SEATTLE — Cascade West, Washington State’s last large-scale outdoor apparel contractor, once occupied four floors here in what is now the headquarters of Starbucks, the world’s leading specialty coffee retailer.
As fleece has given way to frappucinos, Cascade West closed in December and plans to auction its machinery next month. The company and its plant in Puyallup, 35 miles south of Seattle, are the latest casualties of outsourcing. The demise is part of a decade-long decline in Northwest U.S. apparel manufacturing as contracts from firms such as Eddie Bauer, the North Face, REI and Lands’ End evaporated because of competition with discount retailers that resulted in production going to cheaper operations in countries such as Mexico and China.
While Cascade West and others have succumbed, many industry executives said the future of the Northwest apparel sector is in small-scale, high-end niche apparel companies and textile makers such as Beaverton, Ore.-based InSport, a specialty athletic-apparel firm that makes 98 percent of its line at three Northwest factories in Salem and Hillboro, Ore., as well as Vancouver, Wash.
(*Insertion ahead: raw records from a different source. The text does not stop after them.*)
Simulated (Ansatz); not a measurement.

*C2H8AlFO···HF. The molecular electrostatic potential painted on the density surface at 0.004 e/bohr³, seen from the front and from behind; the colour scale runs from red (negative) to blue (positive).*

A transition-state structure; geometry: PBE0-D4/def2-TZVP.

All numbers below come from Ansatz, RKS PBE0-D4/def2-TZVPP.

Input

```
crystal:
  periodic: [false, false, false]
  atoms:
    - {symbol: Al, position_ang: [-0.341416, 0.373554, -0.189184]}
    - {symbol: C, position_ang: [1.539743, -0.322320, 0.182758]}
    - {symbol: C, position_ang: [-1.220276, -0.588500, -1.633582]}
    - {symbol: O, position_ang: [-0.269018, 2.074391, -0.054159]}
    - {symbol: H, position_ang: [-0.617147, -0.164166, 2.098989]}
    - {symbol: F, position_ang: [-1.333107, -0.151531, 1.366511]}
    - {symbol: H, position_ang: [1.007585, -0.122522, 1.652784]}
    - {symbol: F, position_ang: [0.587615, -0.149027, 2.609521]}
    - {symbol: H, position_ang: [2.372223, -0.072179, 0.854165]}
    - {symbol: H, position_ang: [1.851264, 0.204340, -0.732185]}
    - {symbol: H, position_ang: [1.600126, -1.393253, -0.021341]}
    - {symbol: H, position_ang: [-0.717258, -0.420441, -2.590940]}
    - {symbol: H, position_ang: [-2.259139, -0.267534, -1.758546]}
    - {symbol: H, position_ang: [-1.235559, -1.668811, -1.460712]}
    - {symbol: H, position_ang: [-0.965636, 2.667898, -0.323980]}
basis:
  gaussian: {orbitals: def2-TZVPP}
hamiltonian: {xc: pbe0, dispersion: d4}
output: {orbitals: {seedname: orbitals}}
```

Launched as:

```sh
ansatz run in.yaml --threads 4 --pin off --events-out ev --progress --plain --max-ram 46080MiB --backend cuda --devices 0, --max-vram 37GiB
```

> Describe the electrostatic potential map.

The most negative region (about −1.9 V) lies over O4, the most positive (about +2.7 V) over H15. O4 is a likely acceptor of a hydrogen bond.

InSport, which brings in $10 million to $20 million in annual sales contracts, does all cutting and sewing in the Northwest, except for its performance outerwear. The outerwear accounts for 2 percent of sales and is spread among contractors in Macau, Bangladesh and China.?
“The reason it works for us is because we’re a small second- and third-tier player,” said InSport president Eric Merk. “We’re important to a local contractor where we wouldn’t be to one offshore.”
There has been a 50 percent drop in the labor force for Washington state apparel manufacturing since 1994, according to the state’s Employment Security Department. Those seasonally adjusted figures, excluding the textile manufacturing and retail sector, show 4,693 employees for the third quarter of 1993. During the same period of 2003, the number had fallen to 2,259 after a peak of 5,402 workers in the third quarter of 1997.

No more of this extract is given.